As the housing market continues to inch towards improvement, a backlog of foreclosures continues to slow it down. Industry analysts are now suggesting that one of the foreclosure laws intended to protect consumers is partially to blame for this clog in the system.
Judicial vs. Non-judicial Foreclosure
States have variations in their foreclosure laws, one of which being whether the courts get involved in the proceedings or not. In a non-judicial foreclosure state, lenders are not required to obtain court approval before foreclosing on a home. On the other side, judicial foreclosure states require that the lender file complaint with the court, prove they made good faith efforts to collect on the debt prior and wait for the court to manage the foreclosure. The average judicial foreclosure now takes upwards of 300 days or more to complete.
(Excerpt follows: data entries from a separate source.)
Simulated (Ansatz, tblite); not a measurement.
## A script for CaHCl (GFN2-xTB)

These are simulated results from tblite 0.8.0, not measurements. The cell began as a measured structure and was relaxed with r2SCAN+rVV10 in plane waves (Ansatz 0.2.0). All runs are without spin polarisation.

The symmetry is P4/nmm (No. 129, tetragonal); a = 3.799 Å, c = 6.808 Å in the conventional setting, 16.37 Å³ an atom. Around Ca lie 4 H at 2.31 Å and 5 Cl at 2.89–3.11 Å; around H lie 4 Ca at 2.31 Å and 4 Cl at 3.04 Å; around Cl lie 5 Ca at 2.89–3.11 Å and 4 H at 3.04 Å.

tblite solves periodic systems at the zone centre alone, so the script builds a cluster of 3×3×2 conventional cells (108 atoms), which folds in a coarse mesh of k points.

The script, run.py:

Many are now blaming much of the backlog in foreclosure processing on the judicial process, stating that the numerous foreclosure filings presented to the court are slowing down the completion of the process. Further, the high volume of foreclosure cases the court is required to process is causing delays in the economic recovery we have been hoping for. For borrowers, many are left up in the air about their eviction date and their financial futures as they wait for the courts to complete a process that may have been avoided had the lender extended mortgage debt help prior to getting the courts involved.
Since each state carries different specifics in terms of the foreclosure laws, anyone at risk of losing their home should consult a foreclosure attorney to review their case. In many cases, an attorney can help negotiate an alternative solution before the home enters, what could be, a lengthy foreclosure process.